Michael Semak (1934, Welland, Ontario–2020, Oshawa, Ontario)
Michael Semak (1934–2020) is best known for his intimate, intense documentary photographs from the 1960s and 1970s. In this untitled image, we see a young man comforting a long-haired seated figure. The man’s head is bowed and his hands rest on her back and neck as she tilts her head into his chest. Only the location in which the photograph was taken gives us some context for this dramatic emotional encounter. Warrendale was an experimental institution outside of Toronto for the psychological treatment of children. Unlike earlier generations of documentary photographers, Semak’s photographs do not seek to order the world or to advocate for specific causes. Instead, his goal was to “provoke, disturb, and enlighten.”
As a leading figure among a younger generation of photographers who brought a distinctly subjective approach to documentary photography, Semak was in demand as a freelancer working for the National Film Board (NFB) and helped to shape the Still Photography Division’s shift to a more modern style of photography under the direction of Lorraine Monk. In the midst of the social upheavals of the 1960s and 1970s, Semak found suitable photographic subjects in his own family and members of socially marginalized communities in Canada, and by travelling the world.

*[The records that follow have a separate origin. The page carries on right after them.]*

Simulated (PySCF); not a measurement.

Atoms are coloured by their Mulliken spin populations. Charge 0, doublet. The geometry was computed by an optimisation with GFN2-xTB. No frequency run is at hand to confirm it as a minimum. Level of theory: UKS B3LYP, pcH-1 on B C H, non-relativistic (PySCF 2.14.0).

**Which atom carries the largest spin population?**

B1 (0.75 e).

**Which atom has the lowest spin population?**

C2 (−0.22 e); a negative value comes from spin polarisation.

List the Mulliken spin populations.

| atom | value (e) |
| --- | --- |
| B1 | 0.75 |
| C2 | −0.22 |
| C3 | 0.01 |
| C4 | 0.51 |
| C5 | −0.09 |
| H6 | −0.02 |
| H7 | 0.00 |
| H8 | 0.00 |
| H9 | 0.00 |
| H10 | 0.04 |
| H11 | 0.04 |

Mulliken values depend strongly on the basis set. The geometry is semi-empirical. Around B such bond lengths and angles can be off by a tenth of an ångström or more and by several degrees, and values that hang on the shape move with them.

In 1969, the NFB published a series of photographs Semak made on a Canada Council–funded trip to Ghana in the wake of Ghana’s independence from Britain, and the photo series won the NFB’s Gold Medal. Many of his projects were commissioned by the NFB, although he also worked for major news publications like Time, LIFE, and National Geographic. As well, his work was published in photographic art magazines such as Impressions (Canada) and Camera (Switzerland). Semak taught at York University for three decades.